For some weird reason, these two topics have been on my mind/coming up in conversations recently. So here is a brief discussion/rant. Enjoy, or stop reading now if you truly love the concept of man caves. And of mom guilt. Neither make sense to me.
Man Caves — why? So a man, presumably married and with one or more kids, needs this “special” getaway space filled with electronics and who knows what else. So…you want to pretend like you don’t have a family and return to your pimply teenager roots in your parents’ house playing video games. Alone. Got it. Yes, everyone needs some alone time and methods to rejuvenate, but I don’t think specially carving out a room (or entire floor) within a family home, just for this purpose, is necessary. It’s actually kind of insulting that so many men would love to spend hours alone in a room watching TV/sports, playing video games, and drinking (or perhaps with their equally childish man cave buddies), rather than building the family they committed to. The home is for family. There is the option of scheduling time with friends, going out for a beer, or doing some physical activity outdoors for goodness’ sake. If none of this sounds appealing and you’d rather just be alone in your cave while the rest of your family does their thing, perhaps you shouldn’t have gotten married or had kids. Man caves. Bah!
Sharp turn to mom guilt. I never really heard this term until I became a mom and spent countless hours (often in the middle of the night) on Google searching what to do, am I doing this right, is baby acting normally, baby was acting normally 5 seconds ago but now that she is doing this new thing is she still acting normally, etc. I remember reading the words “mom guilt” in so many places on the internet that I internalized this concept. I felt guilty for failing at breastfeeding (it happens, yo!). I felt guilty for gaining a little too much pregnancy weight. I felt guilty for having to go back to work when baby was a mere 12 weeks old, knowing full well that so many women have to go back to work after 6, 4, or even 2 weeks (only in America). I felt guilty that my kid was going to daycare. So much guilt all over the place!

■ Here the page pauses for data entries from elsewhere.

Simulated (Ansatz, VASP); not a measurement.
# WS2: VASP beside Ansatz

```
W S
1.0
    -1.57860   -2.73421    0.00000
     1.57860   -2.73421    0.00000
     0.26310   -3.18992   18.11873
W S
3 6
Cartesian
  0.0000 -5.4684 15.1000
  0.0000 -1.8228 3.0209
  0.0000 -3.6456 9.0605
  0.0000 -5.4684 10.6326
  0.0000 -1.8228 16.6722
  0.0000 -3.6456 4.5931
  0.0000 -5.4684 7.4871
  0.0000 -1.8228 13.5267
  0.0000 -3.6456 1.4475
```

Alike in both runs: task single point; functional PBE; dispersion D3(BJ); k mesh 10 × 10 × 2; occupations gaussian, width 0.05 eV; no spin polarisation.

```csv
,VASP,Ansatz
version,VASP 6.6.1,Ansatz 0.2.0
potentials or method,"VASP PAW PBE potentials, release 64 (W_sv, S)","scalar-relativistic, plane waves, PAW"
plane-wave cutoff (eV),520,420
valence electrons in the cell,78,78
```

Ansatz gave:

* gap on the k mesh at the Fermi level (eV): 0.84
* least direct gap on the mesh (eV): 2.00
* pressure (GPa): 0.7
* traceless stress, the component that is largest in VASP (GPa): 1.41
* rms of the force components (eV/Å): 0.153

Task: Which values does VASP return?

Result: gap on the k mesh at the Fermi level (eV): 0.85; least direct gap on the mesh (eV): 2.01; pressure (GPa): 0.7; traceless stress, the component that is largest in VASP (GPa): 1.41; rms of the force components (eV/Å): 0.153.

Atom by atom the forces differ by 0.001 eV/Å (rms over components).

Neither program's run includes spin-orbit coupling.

But then, at some point in the haze there was a spark of enlightenment. This mom guilt business is seriously doing nobody any good. The idea of mom guilt seemed almost to be another way for women to keep competing against one another rather than lifting each other up. It’s like trying to do/make anything on Pinterest. Trying to live up to ridiculous expectations when you’re a new parent and juggling 250 other responsibilities is just not going to happen, and not worthwhile. So my kid goes to daycare, and sometimes eats processed goldfish snacks, and sometimes I forget to brush her teeth at night, and her ear piercings had to come out, and I couldn’t spend every waking second of the rest of my life with her bonding and cuddling. Yea, it’s all ok. We all fared much worse growing up, I think, but because of that we developed some grit.
As my friends and I learned during residency from our program director, we have to recharge the battery. (Was that the analogy? Or a gas tank? Whatever. The point is the same). We have one battery that’s running. It depletes with our work, with our relationships, with our commitments, with our stressors, with our giving constantly to others. But we have to do things and find ways of recharging that battery so that we can keep giving to all of these worthwhile and valuable aspects of our lives and not feel burnt out. As moms especially, we have to stop a little (a lot) with the guilt, find a balance between 24/7 coddling and never seeing our kids because of our jobs, and just do our best. Just keep replenishing the battery at regular intervals. And no, us women don’t need a dumb cave to do this with.
A final funny story: A dear friend of mine who is the mom of two and stayed home with her oldest for the first 2 years was telling me how sad and guilty she felt on his first day of daycare. The next day she texted me, saying she was at Target, strolling through the aisles, Starbucks in hand, and all feelings of guilt had suddenly disappeared. I love that story because it was so honest and true – it’s ok to do you sometimes.